Read more: Daycare subsidy woes: When the system lets you down
Do your research
To find high-quality child care spaces, you’ll need to conduct your own research. A good place to start is with your municipality’s website and your province’s Ministry of Education website (search for Child Care Services). This should provide you with a list of licensed centres in your neighbourhood. Then go to community centres and check bulletin boards for information on informal, unlicensed daycares. Also talk to other parents, particularly those with older children who have already gone through the child-care struggle and can look back on it more objectively.
List in hand, do a Google search. Even a quick search for the facility and the caregivers’ names can reveal a possibly checkered past. Next, set up in-person visits. If possible, ask for more than one visit, and try to keep the time flexible so you can drop in unexpectedly.
That’s how Tina Jones was able to narrow down the right daycare for her then two-year-old son, Leo. A self-employed silversmith, Jones dropped in, unannounced, to a popular and expensive Toronto daycare. She was appalled to see kids munching on mass-produced fish sticks.
“The menu clearly stated fish.” She was not impressed. Dropping in to another daycare she noticed the kids eating fresh, hot meals. But what really impressed her was seeing the caregivers sit and eat the same meals as the children.
“This made the world of difference to me,” she said.
Once you’ve visited a place, write down your first impressions. Then compile a list of all your needs and wants, and a list of what each daycare offers. Finally, tally up the costs. Only at this point can you make an apples-to-apples comparison.
Read more from MoneySense: 6 questions to ask daycare providers
Look for subsidies
If, after all this number crunching, you’re still struggling to make ends meet, consider applying for a subsidized daycare spot. Even middle-class families are eligible for subsidy, explains Friendly. That’s because child-care subsidies are means-tested, explains Shannon Hyatt, manager of Children’s Services for the city of Windsor. Each province has different criteria, limits and care options: for instance, a family with two kids under three and earning a combined income of $80,000 would receive a subsidy of $112 per month in Alberta. The same family in Ontario could get up to $580 per month.

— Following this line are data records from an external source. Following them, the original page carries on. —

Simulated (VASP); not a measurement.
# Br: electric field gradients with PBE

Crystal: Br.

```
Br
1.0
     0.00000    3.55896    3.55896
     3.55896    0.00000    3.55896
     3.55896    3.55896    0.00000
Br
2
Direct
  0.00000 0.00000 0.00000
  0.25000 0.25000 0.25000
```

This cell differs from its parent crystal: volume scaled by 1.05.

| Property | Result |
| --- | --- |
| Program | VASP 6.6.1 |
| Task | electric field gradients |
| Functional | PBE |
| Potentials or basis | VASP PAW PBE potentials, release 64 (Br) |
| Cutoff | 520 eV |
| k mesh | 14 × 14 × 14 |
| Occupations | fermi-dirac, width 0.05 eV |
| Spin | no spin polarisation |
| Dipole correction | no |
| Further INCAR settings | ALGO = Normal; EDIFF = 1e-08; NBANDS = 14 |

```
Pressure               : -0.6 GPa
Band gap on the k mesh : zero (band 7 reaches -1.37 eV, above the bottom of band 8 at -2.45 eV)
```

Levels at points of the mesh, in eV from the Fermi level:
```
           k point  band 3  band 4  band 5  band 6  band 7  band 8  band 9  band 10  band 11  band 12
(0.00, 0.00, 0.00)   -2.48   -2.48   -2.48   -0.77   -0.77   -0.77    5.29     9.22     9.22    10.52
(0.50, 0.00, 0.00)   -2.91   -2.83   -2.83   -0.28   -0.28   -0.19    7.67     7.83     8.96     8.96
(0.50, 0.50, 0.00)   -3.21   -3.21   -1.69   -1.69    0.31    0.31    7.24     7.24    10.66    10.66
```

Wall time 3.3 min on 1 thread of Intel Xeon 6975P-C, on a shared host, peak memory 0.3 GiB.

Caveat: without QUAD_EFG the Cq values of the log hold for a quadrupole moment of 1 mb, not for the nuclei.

The key with subsidies is to realize that the burden of proof is on you. You’ll be required to submit tax returns, income statements, rental receipts or mortgage statements. Despite the hassle, 40-year-old Rosalind Tantalo is grateful for the daycare subsidy she was able to qualify for. Without it, the single mother wouldn’t have been able to finish her schooling and build her now-successful decluttering, downsizing and staging business.
Is it worth it?
All this sounds like a lot of work, and you may be wondering if it’s worth it. It’s the question I asked myself after delaying my return-to-work date by almost eight weeks. But with persistence, and a bit of luck, my boys ended up in a wonderful non-profit daycare a 10-minute drive from my home. It’s known in my area for its mix of long-term, engaged caregivers and newly graduated, passionate early childhood education graduates. While its not the cheapest, it’s affordable. Most important, it provides peace of mind that’s worth its weight in gold.
When calculating childcare costs be sure to ask if the monthly fee is a flat, all-inclusive rate, or if there are additional charges. A list of extra charges may include:
- Early drop-off / late pick-up costs: Some daycares operate based on a school schedule. That means if you need to drop your child off before 8:30 am and pick up after 4 pm you may have to pay an early drop-off/late pick-up fee. Expect to pay approximately $60 for one option, or $120 for both options. Some centres will charge a steep $1 per minute for any pick up past closing time (usually after 6 or 6:30 pm).
- Opt-in or mandatory food plans: While some facilities have on-site cooks, the majority of daycares use off-site catering companies that specialize in children’s meals. The cost varies but budget between $60 and $120 per month.
- Uniforms: This only applies to children 30 months and older attending private daycares. Estimate about $150 per year, minimum.
- Holiday fees: Most daycares don’t charge extra for care during holidays, but if your child attends a private daycare, such as a Montessori, you’ll need to budget for additional “camp” fees. Estimate about $250 per holiday week (this includes March Break and Christmas holidays and can include summer camps, as well).
- Daycare supplies: If your child is not potty-trained, you’ll probably need to supply the daycare with diapers, wipes, and creams. You’ll also need to provide bottles, blankets and soothers, as well as extra clothes. While these aren’t strictly, additional costs, you will need to factor in sets of two for certain things (such as summer hats, soothers, or blankets). Variable costs.